¹ Tencent AI Lab, ² China Literature Ltd.
*Longyue Wang¹ is the corresponding author: vinnlywang@tencent.com
GuoFeng Webnovel is a publicly copyrighted, high-quality, discourse-level and multilingual corpus of web fiction. Specifically, its distinguishing feature lies in:
- Rich Linguistic and Cultural Phenomena: literary texts contain more complex linguistic and cultural knowledge than non-literary ones.
- Long-Range Context: literature such as novels have much longer contexts than texts in other domains.
- Artificial General Intelligence: we anticipate that this dataset will not only advance existing research in the fields of machine translation but also inspire novel studies with Large Language Models.
- [20/05/2024] 🛰️🛰️🛰️ GuoFeng Webnovel Corpus V2 is released: two discourse-level datasets for Chinese→German and Chinese→Russian.
- [15/05/2023] WMT23 Shared Task: Discourse-Level Literary Translation
- [15/05/2024] 🎉🎉🎉 GuoFeng Github is online now 🎉🎉🎉
- [06/05/2023] 🚀🚀🚀 GuoFeng Webnovel Corpus V1 is released: a discourse-level dataset with sentence-level alignment for Chinese→English.
- [14/04/2023] WMT23 Shared Task: Discourse-Level Literary Translation
The dataset covers 14 genres such as fantasy science and romance. The detailed statistics are shown as follows.
The word cloud of high-frequency words in different langauges as shown follows.
The data example sampled from Chinese-English set, and the colored words demonstrate rich linguistic phenomena.
Copyright is a crucial consideration when it comes to releasing literary texts, and we (Tencent AI Lab and China Literature Ltd.) are the rightful copyright owners of the web fictions included in this dataset. We are pleased to make this data available to the research community, subject to certain terms and conditions.

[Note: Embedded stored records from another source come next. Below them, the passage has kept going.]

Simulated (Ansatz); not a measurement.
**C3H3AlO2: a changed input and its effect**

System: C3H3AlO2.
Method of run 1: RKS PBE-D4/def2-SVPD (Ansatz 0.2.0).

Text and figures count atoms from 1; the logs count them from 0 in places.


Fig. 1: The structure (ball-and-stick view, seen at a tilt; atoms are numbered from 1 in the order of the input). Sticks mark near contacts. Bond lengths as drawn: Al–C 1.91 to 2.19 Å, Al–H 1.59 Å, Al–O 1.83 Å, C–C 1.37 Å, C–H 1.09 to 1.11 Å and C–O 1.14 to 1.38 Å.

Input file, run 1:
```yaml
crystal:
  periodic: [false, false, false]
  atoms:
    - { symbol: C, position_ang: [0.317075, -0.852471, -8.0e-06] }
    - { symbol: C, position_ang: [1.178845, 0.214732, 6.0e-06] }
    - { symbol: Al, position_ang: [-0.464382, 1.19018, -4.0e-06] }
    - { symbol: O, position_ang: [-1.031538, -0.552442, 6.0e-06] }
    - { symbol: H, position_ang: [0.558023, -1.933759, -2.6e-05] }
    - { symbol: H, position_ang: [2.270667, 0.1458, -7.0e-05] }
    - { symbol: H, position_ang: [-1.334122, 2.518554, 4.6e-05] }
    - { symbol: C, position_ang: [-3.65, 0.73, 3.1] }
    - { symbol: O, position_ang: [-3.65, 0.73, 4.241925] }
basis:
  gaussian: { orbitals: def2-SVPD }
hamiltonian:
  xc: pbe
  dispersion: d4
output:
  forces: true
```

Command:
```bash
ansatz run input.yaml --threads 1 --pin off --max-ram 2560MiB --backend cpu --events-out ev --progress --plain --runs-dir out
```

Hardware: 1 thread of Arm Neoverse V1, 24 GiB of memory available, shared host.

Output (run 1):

- 🔔 GuoFeng Webnovel Corpus is copyrighted by Tencent AI Lab and China Literature Limited.
- 🚦 After completing the registration process with your institute information, WMT participants or researchers are granted permission to use the dataset solely for non-commercial research purposes and must comply with the principles of fair use (CC-BY 4.0).
- 🔒 Modifying or redistributing the dataset is strictly prohibited. If you plan to make any changes to the dataset, such as adding more annotations, with the intention of publishing it publicly, please contact us first to obtain written consent.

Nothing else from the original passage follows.